Investigating the Role of Curriculum Materials
Overview
“Investigating the Role of Curriculum Materials” was a study led by University of Michigan graduate student Susanna Farmer with guidance from her advisor Dr. Deborah Ball. The project examined the various factors that influenced an educator’s success in shifting to a project-based learning curriculum model.
Principal Investigator:
Susanna Farmer, University of Michigan graduate student, with guidance from her advisor Dr. Deborah BallYear of Funding:
2014-2016
Details
The purpose of this project was to better understand the work teachers do to use guidance from curriculum materials as the basis for project-based classroom instruction. For this study, a researcher followed six second-grade teachers as they taught Project PLACE, a second grade project-based social studies and content literacy curriculum. These teachers, who were new to project-based learning, saw the detailed lesson plans in the curriculum as an important resource for helping them transition to project-based learning, and they remained committed to using these plans throughout the year. Even so, as they taught the Project PLACE units, they commonly departed from elements of the guidance included in the plans.

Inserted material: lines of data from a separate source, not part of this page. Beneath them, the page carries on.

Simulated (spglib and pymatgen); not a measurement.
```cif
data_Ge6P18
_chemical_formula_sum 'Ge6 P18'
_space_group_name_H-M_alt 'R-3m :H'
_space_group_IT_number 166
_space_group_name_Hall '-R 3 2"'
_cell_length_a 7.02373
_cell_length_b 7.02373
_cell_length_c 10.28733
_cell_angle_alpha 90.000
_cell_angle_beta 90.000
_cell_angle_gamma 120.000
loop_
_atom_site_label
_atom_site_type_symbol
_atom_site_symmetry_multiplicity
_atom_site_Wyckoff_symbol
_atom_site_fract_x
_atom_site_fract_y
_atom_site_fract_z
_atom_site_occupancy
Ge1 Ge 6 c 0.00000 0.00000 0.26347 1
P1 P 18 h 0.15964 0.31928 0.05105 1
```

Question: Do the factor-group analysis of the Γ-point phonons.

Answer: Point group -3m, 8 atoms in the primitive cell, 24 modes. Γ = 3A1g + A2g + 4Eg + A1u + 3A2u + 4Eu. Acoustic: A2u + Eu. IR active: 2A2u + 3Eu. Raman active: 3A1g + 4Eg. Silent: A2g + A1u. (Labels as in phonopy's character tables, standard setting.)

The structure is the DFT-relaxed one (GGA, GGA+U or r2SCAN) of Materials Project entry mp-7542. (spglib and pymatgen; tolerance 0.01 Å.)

Analysis of these teachers’ instruction suggested that using the guidance from the curriculum materials involved a process of active translation from the written guidance to instructional designs and interactions. To translate the written guidance, teachers had to prioritize among different elements contained in plans, especially as they encountered common problems of teaching such as time constraints. The work of translating also involved selecting and employing teaching techniques that were not detailed in the plans. The Project PLACE units played out differently across the six classrooms observed; these variations were related to differences in teachers’ repertoires of instructional techniques as well as to individual decisions teachers made about what to prioritize from the lesson plans in their particular instructional situations.
This study has implications for the design of professional development connected with the use of project-based curriculum materials. Professional development can support teachers’ use of the curriculum materials by preparing them to translate the guidance in the materials, helping them think together about how to determine the significance of various parts of the lesson, anticipate and plan for issues that might arise, and consider possible techniques to use. In addition, professional development can provide opportunities for teachers to observe techniques that can be used to implement lesson plans, consider the pros and cons of these techniques, and discuss which techniques might be useful in which kinds of instructional situations.
This study also has implications for the design of project-based curriculum materials, raising questions about how curriculum developers might best communicate the priorities of a project-based curriculum to teachers while acknowledging that various instructional situations will call for different ways of prioritizing the guidance within the curriculum.